SO we’re back in League One. That’s great, but we need to remember a very important detail. We were never actually relegated from League One in the first place.

We were the first club in the Football League to suffer a points deduction for going into administration in 2004, and that cost us our place in the third tier.

If we’d been allowed to keep hold of the points we’d earned, we would have finished 18th, two places above the relegation zone, and MK Dons would have gone down instead. We even out-scored fourth-placed Brentford!

I’m not at all averse to financial regulations controlling football clubs’ spending, and if we’d been guilty of trying to gain an unfair advantage I’d accept the punishment.

However, the penalty we suffered was a political decision, not one which was based on looking into the details of our case.

A political decision which, ultimately, led to disaster after disaster:

• Another relegation from a division we shouldn’t have been in to begin with.

• The horror of seeing the club on the brink of extinction and having to be saved by fans rallying to pay a bond to allow the 2011-12 season to commence.

• A second run-in with a different set of owners.

Essentially, our problem was Leicester City. They’d achieved success by spending extravagantly on their squad, then going into administration. This meant their debts were essentially wiped and they could continue without penalty. They weren’t the first club to do this.

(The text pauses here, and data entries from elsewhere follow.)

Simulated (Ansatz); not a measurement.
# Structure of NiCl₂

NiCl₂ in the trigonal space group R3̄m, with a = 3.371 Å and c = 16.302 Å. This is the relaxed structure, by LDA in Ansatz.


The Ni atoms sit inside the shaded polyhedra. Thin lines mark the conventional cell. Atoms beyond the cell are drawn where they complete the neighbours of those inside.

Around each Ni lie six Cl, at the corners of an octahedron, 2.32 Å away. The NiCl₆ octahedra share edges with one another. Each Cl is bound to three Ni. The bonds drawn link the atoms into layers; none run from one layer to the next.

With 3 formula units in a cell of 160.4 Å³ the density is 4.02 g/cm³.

Understandably, the Football League decided that clubs should be prevented from doing this, and introduced an automatic 10-point penalty for entering into administration.

As a deterrent from trying to pull off a crafty trick and gain an unfair advantage over your opponents, this was absolutely fair enough. However, that wasn’t the only reason a club might have for going down the administration route.

Unfortunately, we were the first club to take that decision after the Football League brought in the penalty. We didn’t go into administration to avoid paying the bills; we did it because a brief opportunity arose to take that step and therefore take the club out of the hands of an owner who seemed likely to drive us out of existence.

Sadly, our appeal was turned down. Our case was compelling: self preservation. However, the Football League wasn’t about to create a rule and then the first club who broke it get away with it.

There is a silver lining though. Look back at the list of woes we suffered as a consequence of the Football League’s stubborn insistence on applying a 10-point deduction in inappropriate circumstances.

Then, remind yourself that there’s another consequence of that ludicrous, cruel decision.

If we hadn’t suffered through all that, there’s no way that Humphrey Ker would have calculated that we’re the underdog story Rob and Ryan would want to take control of. They’d have bought Hartlepool instead, and we’d probably be in League Two, scraping along and muttering about their good fortune as they leap-frogged us into League One.

If you’ve suffered through those 20 years of pain, ask yourself this: what if you could go back in time and tell your younger self that it’d all end in us enjoying back-to-back promotions with a squad of iconic players to compare with the legends of 1978?

That we’d have the resources to keep building thanks to a pair of philanthropic superstar owners who have also given a real fillip to the town (let’s not blow your younger mind with the whole city status thing - this is enough to compute in one go. Best not to mention Trump either).

That we’d be building a new Kop with a 5,500 capacity, and harbour ambitious plans for the rest of the Racecourse.

I think your 2004 self would have a few questions.

Most obviously, who is this haggard, vaguely familiar pensioner that has just materialised in their front room, just as they were settling down to watch Harry Hill’s first episode as narrator of “You’ve Been Framed”?

Secondly, are Busted now bigger than the Beatles?

And most obviously, who will win the next Grand National?

It’d take some effort, and quite a lot of time to explain the saga of Wrexham AFC over the next 20 years (although if you managed to bring a stack of Evening Leaders across time, that’d speed the process up considerably).

They’d come to an obvious conclusion though: sometimes you have to suffer to get what you want. We’re in an unimaginably good place right now, and if you successfully convince yourself that you’ve managed to pull off a Ghost of Christmas to Come-style stunt and it’s all true, I reckon they’d happily accept the pain for the ultimate pay-off.